Balian noted that Monday was the 28th anniversary of the day Linda and John Sohus were reported missing.

"What do we do with a case 28 years old?" he said, acknowledging there are no eye witnesses or physical evidence in the case.

"Circumstantial evidence is just as powerful," Balian said as he detailed the pieces of his puzzle.

"Not only does he flee, he changes his identity and discontinues contacts with friends. Why? Because he's a murderer," the prosecutor said.

Eventually, Gerhartsreiter turned up on the East Coast using the name Clark Rockefeller and living well at the expense of his wealthy wife.

Gerhartsreiter was previously prosecuted for kidnapping his own daughter and is serving a prison sentence for that crime.

Defense lawyers have suggested that he lived a life of pretense, making up wild stories about royal lineage, but they say he never killed anyone.

"He lied at will and his life was based on that," Denner said. "He said he was a filmmaker and he could amend the script anytime he wanted."
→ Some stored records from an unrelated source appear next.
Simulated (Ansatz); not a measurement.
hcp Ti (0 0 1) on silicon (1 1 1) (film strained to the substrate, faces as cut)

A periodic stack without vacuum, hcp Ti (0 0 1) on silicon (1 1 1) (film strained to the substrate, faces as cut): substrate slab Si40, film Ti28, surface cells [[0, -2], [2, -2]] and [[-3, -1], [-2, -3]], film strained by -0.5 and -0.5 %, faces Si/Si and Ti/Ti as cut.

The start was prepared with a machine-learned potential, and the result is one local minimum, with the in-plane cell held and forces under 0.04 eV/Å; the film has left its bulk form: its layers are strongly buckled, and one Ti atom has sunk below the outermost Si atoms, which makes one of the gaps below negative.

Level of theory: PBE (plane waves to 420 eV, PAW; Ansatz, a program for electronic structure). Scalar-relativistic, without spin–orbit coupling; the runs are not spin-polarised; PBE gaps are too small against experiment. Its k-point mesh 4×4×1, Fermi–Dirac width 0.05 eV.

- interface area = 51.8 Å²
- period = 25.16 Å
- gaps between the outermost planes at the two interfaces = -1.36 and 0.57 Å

Balian reminded jurors of testimony by former friends from San Marino. A woman remembered seeing dirt in his yard where a large hole had been dug. A forensic expert said traces of blood were found on the concrete floor beneath a rug in the guest cottage the defendant occupied. But it was never clear if the blood was human or animal and it was not linked to Gerhartsreiter.

The prosecutor also emphasized what was found in the backyard grave along with bones — plastic shopping bags from the University of Southern California and University of Wisconsin at Milwaukee, two colleges the defendant attended.

"The case is easy," said Balian. "The evidence is right in front of your eyes."

The only thing missing, he acknowledged is a motive. Why would the defendant kill John Sohus?

"The prosecution need not prove why," he said. "It's not part of our burden of proof. Nor do we need to prove the type of weapon used or where he was killed."

Superior Court Judge George Lomeli instructed jurors that if they cannot agree on the charge of first-degree murder, they have the option of considering second-degree murder, which does not require premeditation.

He told jurors to return Tuesday for Balian's rebuttal before the start of their deliberations.